Yesterday, the Wall Street Journal ran an article By James Taranto entitled “Why the Left Needs Racism,” which argues that the American left routinely invokes racism as a tactic for securing minority votes. Taranto writes that
The political left claims to love racial diversity, but it bitterly opposes such diversity on the political right. This is an obvious matter of political self-interest: Since 1964, blacks have voted overwhelmingly Democratic. If Republicans were able to attract black votes, the result would be catastrophic for the Democratic Party. Even in 2008, the Democrats’ best presidential year since ’64, if the black vote had been evenly split between the parties (and holding the nonblack vote constant), Barack Obama would have gotten about 48% of the vote and John McCain would be president.
To keep blacks voting Democratic, it is necessary for the party and its supporters to keep alive the idea that racism is prevalent in America and to portray the Republican Party (as well as independent challengers to the Democrats, such as the tea-party movement) as racist.
This line of reasoning is fine, as far as it goes. I would, however, criticize it for being overly functionalist; that is to say that Taranto argues that the spectre of “racism” is only invoked in order to scare minority voters into voting for Democrats. I don’t think he goes quite far enough. As I’ve argued elsewhere, I view spurious claims of racism (or indeed, as CJ has ably discussed, disingenuous attempts to link quite legitimate dissent to figures like the Unabomber and Timothy McVeigh) as being akin to attempting to poison the epistemological well. By attempting to cement in the public mind the link between “racism” and “conservatism” (broadly defined), a brazen attempt at de-legitimating certain political voices a priori is being made.

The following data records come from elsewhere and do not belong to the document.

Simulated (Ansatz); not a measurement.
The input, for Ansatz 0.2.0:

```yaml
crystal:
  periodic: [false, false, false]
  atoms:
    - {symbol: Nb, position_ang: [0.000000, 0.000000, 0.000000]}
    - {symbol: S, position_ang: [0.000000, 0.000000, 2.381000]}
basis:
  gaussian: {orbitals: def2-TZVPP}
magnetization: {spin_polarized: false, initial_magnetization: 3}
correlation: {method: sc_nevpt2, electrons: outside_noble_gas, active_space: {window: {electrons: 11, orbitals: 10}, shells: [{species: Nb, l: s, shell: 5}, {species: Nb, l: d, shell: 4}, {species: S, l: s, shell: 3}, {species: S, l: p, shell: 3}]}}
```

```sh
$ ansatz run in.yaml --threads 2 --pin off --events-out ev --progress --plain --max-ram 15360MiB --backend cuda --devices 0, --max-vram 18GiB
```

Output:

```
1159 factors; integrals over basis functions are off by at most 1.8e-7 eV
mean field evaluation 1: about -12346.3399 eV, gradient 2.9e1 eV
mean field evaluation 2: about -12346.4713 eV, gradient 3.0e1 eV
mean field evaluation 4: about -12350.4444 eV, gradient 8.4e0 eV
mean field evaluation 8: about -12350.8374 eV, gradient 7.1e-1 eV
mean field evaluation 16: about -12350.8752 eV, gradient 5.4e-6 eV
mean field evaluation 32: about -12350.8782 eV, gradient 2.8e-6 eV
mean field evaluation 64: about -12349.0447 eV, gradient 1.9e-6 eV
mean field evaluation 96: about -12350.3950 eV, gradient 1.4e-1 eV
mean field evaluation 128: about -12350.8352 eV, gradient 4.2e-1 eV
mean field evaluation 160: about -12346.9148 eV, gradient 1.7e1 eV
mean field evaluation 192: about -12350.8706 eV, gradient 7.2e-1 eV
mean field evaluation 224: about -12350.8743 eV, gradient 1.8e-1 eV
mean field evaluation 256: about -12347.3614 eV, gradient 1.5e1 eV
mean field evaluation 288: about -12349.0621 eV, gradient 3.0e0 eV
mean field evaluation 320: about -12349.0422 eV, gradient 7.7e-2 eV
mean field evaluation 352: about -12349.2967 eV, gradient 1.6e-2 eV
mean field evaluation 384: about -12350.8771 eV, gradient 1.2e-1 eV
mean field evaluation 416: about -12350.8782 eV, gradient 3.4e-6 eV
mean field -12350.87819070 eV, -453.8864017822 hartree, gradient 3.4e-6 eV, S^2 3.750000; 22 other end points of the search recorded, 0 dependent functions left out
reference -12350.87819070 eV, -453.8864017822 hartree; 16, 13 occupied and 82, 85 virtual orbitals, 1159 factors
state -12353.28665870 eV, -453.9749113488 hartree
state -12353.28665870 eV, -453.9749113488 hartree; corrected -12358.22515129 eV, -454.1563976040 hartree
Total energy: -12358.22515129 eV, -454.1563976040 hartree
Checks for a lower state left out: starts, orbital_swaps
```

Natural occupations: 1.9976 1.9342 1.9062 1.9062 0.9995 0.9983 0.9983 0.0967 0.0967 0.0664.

As Taranto’s article points out, such attempts are quite often of a categorically dishonest sort, and include such detestable tactics as cropping a picture of a “Tea Party” activist carrying an AR-15 to obscure the fact that the activist was in fact an African-American while simultaneously engaging in ominous hand-wringing over the supposed “racial overtones” of the event he was attending. In this case, the dishonest ploy to create psychological connections between anti-government protests and gun-toting “racists” backfired (as have, one could argue, Bill Clinton’s recent comments regarding the Oklahoma City bombing).
In short, what we’re seeing is a strategy of what is frequently referred to as “othering.” The promotion of a narrative that casts critics of the Obama Administration as an assortment of millenarian Protestants, white supremacists, and dangerous paramilitary would-be insurgents (a stereotype that is clearly based only upon members of the most extreme fringe of right-of-center American political discourse) is also the promotion of the politics of exclusion, a play to employ the semiotics of fear to assert that some ideas are simply too dangerous to tolerate. The problem, of course, is that it is not the ideas themselves that are held up for discussion, but rather those ideologies from which the narrative claims they supposedly derive — that is, ideologies of “hate,” ideologies of “racism,” and ideologies of “violence.”
The necessity of “racism,” then (and I put “racism” in scare quotes because, while there are undoubtedly racists of the most vile sort among the ranks of the “Tea Partiers,”* the “racism” that is most frequently invoked is of the most implied sort, the kind that is usually placed in the mouth of the speaker by the listener) lies in the fact that it can be employed to taint and undermine any conversation and provide a convenient hypertext link, as it were, away from difficult debates and into a usually disconnected realm of moral outrage. Rather than asking whether the people saying that “Cash for Clunkers” or the bank bailouts were a poor use of taxpayer dollars might have some sort of point (incoherent as it may be), a “discussion” can instead be had over the supposed “motivations” of those people — “motivations” which seem to inevitably turn out to be “racism.”
In short, the necessity of “racism” lies in that word’s special power in Western — and particularly American — culture as signifying something close to ultimate evil. Invoking it isn’t simply a ploy to gain votes, as James Taranto argues; rather it is a linguistic strategy designed to de-legitimate certain political voices by associating them with certain meta-discourses of racism, slavery, and violence. In the end, that’s worth a lot more than a few million votes.
* It should not be forgotten that the Left is certainly not free from its own racists, particularly those masquerading as “anti-Zionists.”